Ten years ago, President George W. Bush and top officials in his administration assured Americans that Saddam Hussein had weapons of mass destruction, and that a U.S. invasion of Iraq was justified and wouldn't be that difficult.
"Intelligence gathered by this and other governments leaves no doubt that the Iraq regime continues to possess and conceal some of the most lethal weapons ever devised," Bush said on the eve of the invasion.
The day before, Vice President Dick Cheney predicted American troops would "be greeted as liberators." Asked by Tim Russert of NBC if the administration was prepared "for a long, costly and bloody battle with significant American casualties," Cheney dismissed that possibility.
When the Army chief of staff, General Eric Shinseki, in congressional testimony, said "it would take on the order of several hundred thousand troops" to occupy Iraq, Deputy Defense Secretary Paul Wolfowitz, an architect of the war, dismissed the assertion as "outlandish." Shinseki was soon shown the door by the administration.
Wolfowitz later acknowledged that weapons of mass destruction were simply the easiest rationale to justify a war. "For bureaucratic reasons, we settled on one issue," he said.
It was a long and costly war with significant casualties and no weapons of mass destruction were found.

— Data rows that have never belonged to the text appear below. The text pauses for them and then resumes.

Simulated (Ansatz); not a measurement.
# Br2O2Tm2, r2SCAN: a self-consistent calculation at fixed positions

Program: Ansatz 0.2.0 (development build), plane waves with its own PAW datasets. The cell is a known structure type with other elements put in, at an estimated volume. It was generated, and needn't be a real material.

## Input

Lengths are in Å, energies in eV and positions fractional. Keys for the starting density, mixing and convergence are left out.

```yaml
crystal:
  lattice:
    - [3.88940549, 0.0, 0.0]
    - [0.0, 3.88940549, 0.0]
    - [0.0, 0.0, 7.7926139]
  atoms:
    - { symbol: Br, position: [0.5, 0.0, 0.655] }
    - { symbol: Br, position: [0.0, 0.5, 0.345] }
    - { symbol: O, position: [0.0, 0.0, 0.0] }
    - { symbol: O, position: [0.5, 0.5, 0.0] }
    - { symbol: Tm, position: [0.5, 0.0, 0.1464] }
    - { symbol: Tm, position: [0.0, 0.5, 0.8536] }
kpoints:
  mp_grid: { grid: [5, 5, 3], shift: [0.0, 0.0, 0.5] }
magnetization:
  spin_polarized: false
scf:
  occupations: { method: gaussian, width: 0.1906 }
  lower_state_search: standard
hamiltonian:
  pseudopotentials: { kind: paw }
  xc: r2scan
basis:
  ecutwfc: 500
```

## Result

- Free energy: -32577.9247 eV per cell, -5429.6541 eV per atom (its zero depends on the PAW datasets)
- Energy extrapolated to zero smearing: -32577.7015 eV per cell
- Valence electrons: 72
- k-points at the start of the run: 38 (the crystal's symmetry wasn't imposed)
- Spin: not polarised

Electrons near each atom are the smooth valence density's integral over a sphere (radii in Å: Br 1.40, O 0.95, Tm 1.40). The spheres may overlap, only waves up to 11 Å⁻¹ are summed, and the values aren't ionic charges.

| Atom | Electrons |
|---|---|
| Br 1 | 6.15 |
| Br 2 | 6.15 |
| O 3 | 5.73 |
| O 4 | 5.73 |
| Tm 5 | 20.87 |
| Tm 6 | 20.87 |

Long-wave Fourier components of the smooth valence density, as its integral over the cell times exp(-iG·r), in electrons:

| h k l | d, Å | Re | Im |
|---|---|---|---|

Four years ago Barack Obama, while not as severely off as his predecessor, made Afghanistan seem easier than it has proven to be. "I will make the fight against al-Qaeda and the Taliban the top priority it should be," he said. "This is a war that we have to win."
The Obama administration has decimated al-Qaeda and killed its leader, Osama bin Laden, but few say the war has been won. And Afghanistan has not produced a victory against the Taliban as the president prepares for a gradual withdrawal within two years.